WHILST a few other things have been going on in the world, Pakistan has been going through political turmoil which shows little sign of abating soon. This has been little noticed however, because Pakistan has dropped off the radar, and yet more instability there is hardly news.
Prime minister Imran Khan, the playboy sportsman turned statesman who is Pakistan’s equivalent of a ‘trendy leftie’, has been turfed out following a vote of no confidence. This is the first time such a thing has happened in Pakistan, and even then only after various legal manoeuvres by Khan loyalists in various state institutions to keep him in power, which could have gone either way.
Instead Pakistan has installed Muslim League leader Shahbaz Sharif, scion of the political old guard Khan vowed to sweep away. This represents a change to a more conservative mode of government, which replaces Khan’s attempt to build a state which liberates the less fortunate with one which reflects the actual views of those less fortunate. But the dispute goes a lot deeper than that.
Khan attracted a broad coalition around him, which has largely ebbed away in recent months. As in any coalition, its members were motivated by how their own party and personal interests would best be served.
In a context in which a popular outsider was trying to drain the swamp, few wanted their feet in that swamp. But as time has gone on, Khan’s radicalism, though it has produced some impressive results, has created its own swamp, not through any failure of Khan’s, but because this is Pakistan.
Bad cop, bad cop
LIKE India, Pakistan has always wanted to play both ends against the middle. Its main geopolitical purpose has been to imply a regional threat — if the dictated balance is upset, the West will set the Pakistanis on you, and you will have an Islamic state under foreign domination.
India has benefited more from this than Pakistan – its politicians have got away with a lot on the basis that Indians are the good guys, so they can cosy up to the Russians and Chinese for practical reasons and remain the good guys because they are not Pakistanis. But Pakistan has gained from not allowing any other possible ally get too mighty, even though much of that gain has come in the form of dubious loans and defense pacts, and being made into a nuclear nation to cement its useful bad guy image.

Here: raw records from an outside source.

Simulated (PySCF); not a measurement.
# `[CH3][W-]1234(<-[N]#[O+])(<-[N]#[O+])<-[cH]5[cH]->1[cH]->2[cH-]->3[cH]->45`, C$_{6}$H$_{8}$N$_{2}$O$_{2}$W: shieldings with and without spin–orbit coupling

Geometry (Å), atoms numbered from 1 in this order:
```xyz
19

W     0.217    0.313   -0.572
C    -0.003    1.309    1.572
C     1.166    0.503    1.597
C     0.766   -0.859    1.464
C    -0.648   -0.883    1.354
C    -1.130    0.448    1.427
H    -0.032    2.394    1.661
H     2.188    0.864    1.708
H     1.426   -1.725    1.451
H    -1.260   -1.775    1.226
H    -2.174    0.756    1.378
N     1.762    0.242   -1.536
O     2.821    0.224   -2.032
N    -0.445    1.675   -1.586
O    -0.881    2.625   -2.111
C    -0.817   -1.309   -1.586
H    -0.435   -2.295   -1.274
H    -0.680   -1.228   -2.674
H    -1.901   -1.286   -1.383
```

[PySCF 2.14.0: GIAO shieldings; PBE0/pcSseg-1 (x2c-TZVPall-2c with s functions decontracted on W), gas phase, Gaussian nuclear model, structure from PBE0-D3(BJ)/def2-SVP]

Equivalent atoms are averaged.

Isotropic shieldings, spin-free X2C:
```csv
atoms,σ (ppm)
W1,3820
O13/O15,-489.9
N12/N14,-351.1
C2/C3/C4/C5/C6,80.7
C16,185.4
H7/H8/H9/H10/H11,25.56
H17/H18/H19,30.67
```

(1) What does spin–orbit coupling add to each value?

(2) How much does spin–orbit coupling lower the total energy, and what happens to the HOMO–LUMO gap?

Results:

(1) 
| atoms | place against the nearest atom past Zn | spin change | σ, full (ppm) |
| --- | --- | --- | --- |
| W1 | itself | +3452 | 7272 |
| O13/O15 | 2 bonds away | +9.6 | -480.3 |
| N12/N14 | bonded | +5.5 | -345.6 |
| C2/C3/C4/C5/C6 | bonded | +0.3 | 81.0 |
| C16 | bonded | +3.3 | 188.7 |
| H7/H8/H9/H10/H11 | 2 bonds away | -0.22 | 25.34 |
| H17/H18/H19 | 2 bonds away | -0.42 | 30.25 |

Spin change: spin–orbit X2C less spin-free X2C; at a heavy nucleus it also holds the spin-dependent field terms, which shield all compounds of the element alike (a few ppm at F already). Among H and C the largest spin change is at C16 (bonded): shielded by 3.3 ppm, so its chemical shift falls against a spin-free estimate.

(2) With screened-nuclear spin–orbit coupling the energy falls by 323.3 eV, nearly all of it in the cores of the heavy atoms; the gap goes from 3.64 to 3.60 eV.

Now there are bigger and badder actors out there, Pakistan is trying to reinvent itself as a reasonable, democratic state where serious people want to stay. But there is only one way it can do that — by running even more into the arms of the same powers who have used it for their own purposes, but see the point no more.
Imran Khan straddled the Pakistani and Western worlds. Now he has been removed for biting the hand which fed him, when he couldn’t do anything else if he was running an independent state.
Pakistan may ultimately be better off without Imran Khan. But it is opting to exchange a crisis of confidence for a crisis of principle, and it is unlikely to find that this changes the things it is designed to.
Whose country is it anyway?
Imran Khan maintains that he has been removed by a ‘foreign conspiracy’ against his government. He has not provided what is regarded as evidence by those who have looked at it, but it all depends on what you choose to look at.
Khan has made an anti-corruption drive a central plank of his policy. However he is dealing with the notorious Pakistani deep state known as ‘the Establishment’.
No one makes a secret of this existence of this body, and its composition is broadly known. It is an alliance of the military, the intelligence services and senior public officials, none of whom actually work for the government, as they are pledged to do, but for the highest bidder.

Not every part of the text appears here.